2019 is well under way with new challenges to face as families, and patience to be tested as parents! Perhaps your children are dealing with Mum and Dad separating or transitioning to another school and showing some behavioural issues. Maybe you are overwhelmed at work, stressed by sickness, or struggling to find quality time for family bonding. It’s not easy being a mother, father or step-parent in a progressive society, so we’ve compiled a shortlist of some tips to help keep you sane and kicking parenting goals throughout this New Year.
1. Discipline Doesn’t Have to Be a Dirty Word
The pendulum has swung from one extreme of parenting to another over the years and more recently seems to be suspending somewhere in the middle. Being too strict is considered old fashioned, but being a pushover is also becoming passé.

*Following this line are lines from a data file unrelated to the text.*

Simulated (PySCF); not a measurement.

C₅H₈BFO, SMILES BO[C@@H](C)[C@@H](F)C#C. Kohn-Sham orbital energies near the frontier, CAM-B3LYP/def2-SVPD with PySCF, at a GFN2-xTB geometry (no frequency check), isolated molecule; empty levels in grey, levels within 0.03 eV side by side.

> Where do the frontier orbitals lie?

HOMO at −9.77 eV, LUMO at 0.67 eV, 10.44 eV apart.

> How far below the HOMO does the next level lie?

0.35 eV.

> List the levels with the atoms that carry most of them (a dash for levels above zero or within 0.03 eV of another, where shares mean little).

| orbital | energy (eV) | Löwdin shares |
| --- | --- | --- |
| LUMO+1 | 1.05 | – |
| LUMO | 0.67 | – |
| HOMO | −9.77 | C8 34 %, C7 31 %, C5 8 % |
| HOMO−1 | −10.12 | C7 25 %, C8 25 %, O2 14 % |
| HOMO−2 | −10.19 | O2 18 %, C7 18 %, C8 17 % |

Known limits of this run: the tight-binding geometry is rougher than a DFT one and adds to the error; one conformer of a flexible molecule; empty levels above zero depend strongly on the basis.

A more balance-focused approach is the trend for 2019. This democratic, middle-of-the-road style is now being referred to as authoritative parenting, where children are no longer seen and not heard nor running rampant. Offspring’s opinions are taken into consideration yet limits are firmly placed on their behaviour. As well, reasonable and unwavering discipline is applied when kids fail to meet expectations or disobey the rules. Because discipline is not a dirty word!
2. Self-Care is Not the Same as Being Selfish
When you are exhausted by broken sleep and feel stressed by being stretched too thin between your profession and home duties, it’s testing to find the energy to be an effective parent at all times. And in our fast-paced lives, self-care is so often overlooked when it should be granted higher significance.
Most mothers in particular are nurturers by nature and therefore self-sacrificing. When others’ needs and wants are constantly put ahead of a parent’s own, this can come at a cost to this person’s overall health and well-being. Self-care is defined as taking responsibility to ensure your own basic needs and heart’s desires are met. Vital needs include moving your body through various forms of exercise like running, yoga or even a jump on the trampoline. Nourishing yourself with wholesome foods and getting a good night’s sleep is also relative to self-care. Meeting your heart’s desires might mean indulging in an activity you enjoy or maintaining a favourite hobby. Even something as simple as taking some timeout to yourself to sip a cup of tea in your favourite chair without anyone disrupting your serenity could be an example of practicing the art of self-care.
3. A Response is Better than a Reaction
As parents who are only human, sometimes we allow our emotions to override our rationality so we may react harshly in the heat of the moment rather than keep our cool and respond calmly. The reality is that consistency is what really matters when delivering a consequence, not the magnitude of stinging nor annoyance to your child.
You can’t control your child’s reaction to your discipline; you can only control your own response to their behaviour. Even if your child does not appear to be bothered by your disapproval, a confident, measured, and predictable approach will still have appropriate impact and a better chance of achieving the result you want.
One technique being advocated by coaches on parenting, is to simply walk away from any sort of power struggle as opposed to being dragged into arguing. Stepping aside shows young people that belligerence is not tolerated and takes their power away. You also increase the chances of enabling a more productive conversation once both you and your child have taken some time to cool down and can reapproach the conflict between one another more peacefully, keep calm and carry on!
4. Letting Go of Lawnmower Parenting
Previously parents have been blamed for ‘helicopter parenting’ by hovering over their children and flying down to rescue them at the first sign of distress. Although attempting to be supportive, they’ve been held responsible for nurturing a generation of young adults who lack adaptability, are spoiled and feel entitled.
Now another controversial type of child-rearing, ‘Lawnmower parenting’ cuts down any impediment that threatens to traverse their children’s tracks, just like the landscaping machine these parents are named after. According to teachers who witness this style of child raising, the problem is that their students then don’t obtain the real-life education they need. Children of this type of upbringing don’t get to experience any sense of struggle, practice resolving conflict, nor learn to overcome failure in their early years. Unfortunately, these kids aren’t set up for success in adulthood if not fully equipped with a set of tools to help them thrive. The lesson is to leave your lawnmower in the garden shed and just let your grass grow!
5. Co-parenting is Cool
Did you know that January is known as Divorce Month at law firms around the world? According to marital experts, many couples choose to make the resolution to end their marriage in the New Year. As a result, the term co-parenting has been introduced and refers to the act of raising children together with your ex-partner post separation or divorce. Co-parenting is notoriously challenging to navigate in the direct aftermath of relationship breakdown.
These days co-parenting is common, and can be a positive experience if both parents place their children’s developmental wellbeing first and foremost, interact in a healthy manner and stay on the same page when it comes to discipline. Because accomplishment requires a considerable amount of tolerance, compassion, and cooperation… couples who can master this type of parenting are considered admirable!